One movie review by Alison Ross
"Juno": A Barren Affair
by Alison Ross
So I had some time to kill on a flight back from San Francisco (lovely city, but too damn chilly), and I decided to slay it with a flick. I truly miss the halcyon daze when the already-inflated price of a plane ticket actually afforded you a meal and a movie on board. Now you gotta pay for both, dammit, and I’ve no doubt that the Delta execs still swim in the loot, while us hapless proletariats pick at seat-crumbs and attempt to entertain ourselves jitterbugging to turbulence and avidly anticipating the seatbelt sign de-illumination. But I digress.

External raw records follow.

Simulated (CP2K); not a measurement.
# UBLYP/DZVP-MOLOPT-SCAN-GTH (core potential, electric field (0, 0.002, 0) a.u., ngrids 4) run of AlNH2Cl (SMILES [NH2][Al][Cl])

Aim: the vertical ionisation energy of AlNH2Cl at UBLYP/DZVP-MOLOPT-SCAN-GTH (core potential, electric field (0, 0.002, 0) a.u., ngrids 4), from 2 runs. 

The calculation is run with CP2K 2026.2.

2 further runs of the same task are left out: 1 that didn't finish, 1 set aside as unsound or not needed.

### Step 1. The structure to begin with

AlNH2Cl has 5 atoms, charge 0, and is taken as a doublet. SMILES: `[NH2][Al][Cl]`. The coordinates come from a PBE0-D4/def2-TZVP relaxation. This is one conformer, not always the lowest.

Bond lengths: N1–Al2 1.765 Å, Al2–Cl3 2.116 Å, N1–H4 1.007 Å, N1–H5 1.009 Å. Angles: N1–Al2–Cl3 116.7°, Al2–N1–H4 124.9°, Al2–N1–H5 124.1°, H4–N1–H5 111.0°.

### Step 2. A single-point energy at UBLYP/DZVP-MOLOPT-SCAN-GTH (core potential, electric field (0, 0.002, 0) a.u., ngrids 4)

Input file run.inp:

So anyway, long story short: I swiped my card for "Juno." Six bucks for an Oscar-nommed celluloid feature can’t go to waste, I figger. But oh, how wrong I was. I mean, would someone please tell me why critics and the masses alike are lactating all over this film? It’s way too self-consciously “hip” and it’s fluffy as cotton candy to boot. Now I have no prob with fluffy flicks, but this film has pretenses toward Something Deep, and I hate that. The soundtrack, a nauseatingly cutesy pseudo-indie concoction, is spattered all over the film (seriously, those songs sound like Suzanne Vega’s fetuses singing (don’t get me wrong - Vega is talented, but her fetuses are not) ), and the dialogue is saturated with oh-so-clever teen colloquialisms. Yeah, sure, the actress who plays Juno is pretty good, but she AIN’T worth no Oscar nom, given that she basically stole her shtick from the much-savvier Genene Garafalo anyway, and she sure as hell don’t look 16 (cuz she ain’t).
And another thing. I realize that it’s perfectly valid to make a film about a debutante who gets knocked up and decides against abortion in favor of adoption, since those things do happen. I also realize that such movies don’t mandatorially have to have a political dimension. But dammit, the flick almost seems to propagate some sort of subliminal subtext to induce people into negating the option of abortion. For as ambivalent as I am about abortion, it goes against women’s rights to dissuade it or, gasp, prohibit it, and abortion is CERTAINLY often a more humane option than giving the baby up for adoption, given the epidemic surplus of unwanted children, and given that a child who is lucky enough to be adopted will often suffer severe self-esteem defecits. I’m not against adoption at all, of course, and I have adopted friends who are healthy and happy, but it’s just plain sick to suggest that giving a kid up for adoption is inherently more humane than aborting the fetus. There are certainly times for both, but don’t make sweeping statements that adoption is typically the “better” choice. At least, that’s what I got from the film. Perhaps "Juno" is just an anti-abortion propaganda film dressed up in trendy disguise?
Or perhaps I am completely misguided and the film is simply showing the consequences of choice. Either way, it felt contrived to send some sort of coded message about abortion as an unsavory option.
Of course, some critics have embraced the character of Juno as being a feminist hero owing to her sassy confidence and feisty independence. But then, Juno’s clinging to an older male and the film’s romantic culimation kind of decimate that theory altogether, huh?
And don’t get me started on the rambling story, weak parallel plot or the tepid acting by just about everyone else in the film.
Really, I might well have just bought a cocktail with that six bucks and drunkenly played inflight trivia the entire time. That likely was an activity more pregnant with possibility than the barren "Juno."